Blinking graphs

This question seems quite similar to the problem of parity domination. Let $S$ be the set of vertices with label $1$. The condition that $S$ flips to its complement after updating is equivalent to the condition that $|N[v] \cap S|$ is odd for all $v \in V(G)$, where $N[v] = N(v) \cup \{v\}$. Such a set is called an odd dominating set, and it was proved by Sutner that every graph has such a set. In fact, Sutner's proof involved considering a similar CA. See, e.g., this paper for more about parity domination, or see here for Sutner's article.

Asking whether $G$ has a blinking assignment, then, is equivalent to asking whether $G$ has an odd dominating set whose complement is also an odd dominating set. Writing $d_S[v]$ and $d_{G-S}[v]$ for the size of $N[v] \cap S$ and $N[v] \cap (V(G)-S)$ respectively, we need that for every $v \in V(G)$, the quantities $d_S[v]$ and $d_{G-S}[v]$ are both odd. Since $d_S[v] + d_{G-S}[v] = d(v) + 1$, this means every vertex of $G$ needs to have odd degree. On the other hand, if every vertex of $G$ has odd degree, then any odd dominating set should do the trick, and we're guaranteed that one exists.

So, I believe that $G$ should have a blinking assignment if and only if all its vertices have odd degree.

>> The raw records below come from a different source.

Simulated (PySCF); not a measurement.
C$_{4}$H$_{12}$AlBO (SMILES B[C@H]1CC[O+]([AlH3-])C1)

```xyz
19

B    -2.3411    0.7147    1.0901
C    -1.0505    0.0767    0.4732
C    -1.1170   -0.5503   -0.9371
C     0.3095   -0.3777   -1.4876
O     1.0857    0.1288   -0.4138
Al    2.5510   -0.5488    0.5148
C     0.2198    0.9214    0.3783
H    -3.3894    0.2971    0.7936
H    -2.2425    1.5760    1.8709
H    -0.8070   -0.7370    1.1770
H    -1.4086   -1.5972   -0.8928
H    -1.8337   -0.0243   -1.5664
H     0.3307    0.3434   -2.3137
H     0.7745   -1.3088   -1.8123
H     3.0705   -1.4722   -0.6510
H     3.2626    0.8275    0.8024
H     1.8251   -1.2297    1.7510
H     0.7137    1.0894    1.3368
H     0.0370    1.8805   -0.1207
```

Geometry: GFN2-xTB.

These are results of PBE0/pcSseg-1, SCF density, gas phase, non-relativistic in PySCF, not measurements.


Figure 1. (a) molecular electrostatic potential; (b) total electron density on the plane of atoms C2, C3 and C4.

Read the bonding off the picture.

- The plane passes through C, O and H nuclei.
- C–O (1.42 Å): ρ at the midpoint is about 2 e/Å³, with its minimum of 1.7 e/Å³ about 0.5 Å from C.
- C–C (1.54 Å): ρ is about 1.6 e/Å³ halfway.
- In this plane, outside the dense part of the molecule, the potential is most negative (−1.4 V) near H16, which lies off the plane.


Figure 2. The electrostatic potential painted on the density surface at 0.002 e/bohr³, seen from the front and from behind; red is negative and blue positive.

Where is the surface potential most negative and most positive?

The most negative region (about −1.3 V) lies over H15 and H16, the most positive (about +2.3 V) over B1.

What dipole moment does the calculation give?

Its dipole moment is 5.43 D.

Here is an exact characterization of the graphs with blinking assignments. Let $H$ be an arbitrary bipartite graph with all vertices having odd degree. Let $(X,Y)$ be a bipartition of $H$. Now add edges to $H$ to form a new graph $G$ such that all vertices in $G[X]$ and $G[Y]$ have even degree. A graph constructed in this way has a blinking assignment; namely all vertices in $X$ are assigned $0$ and all vertices in $Y$ are assigned $1$.

Conversely, every graph with a blinking assignment is constructed in this way. Let $G$ be a graph with a blinking assignment and let $X$ be the vertices of weight $0$ and $Y$ be the vertices with weight $1$. Since zeros become ones, each vertex in $X$ has an odd number of neighbours in $Y$. Since ones become zeros, each vertex in $Y$ has an even number of neighbours in $Y$. Repeating the argument for the second iteration, we have that each vertex in $Y$ has an odd number of neighbours in $X$, and each vertex in $X$ has an even number of neighbours in $X$.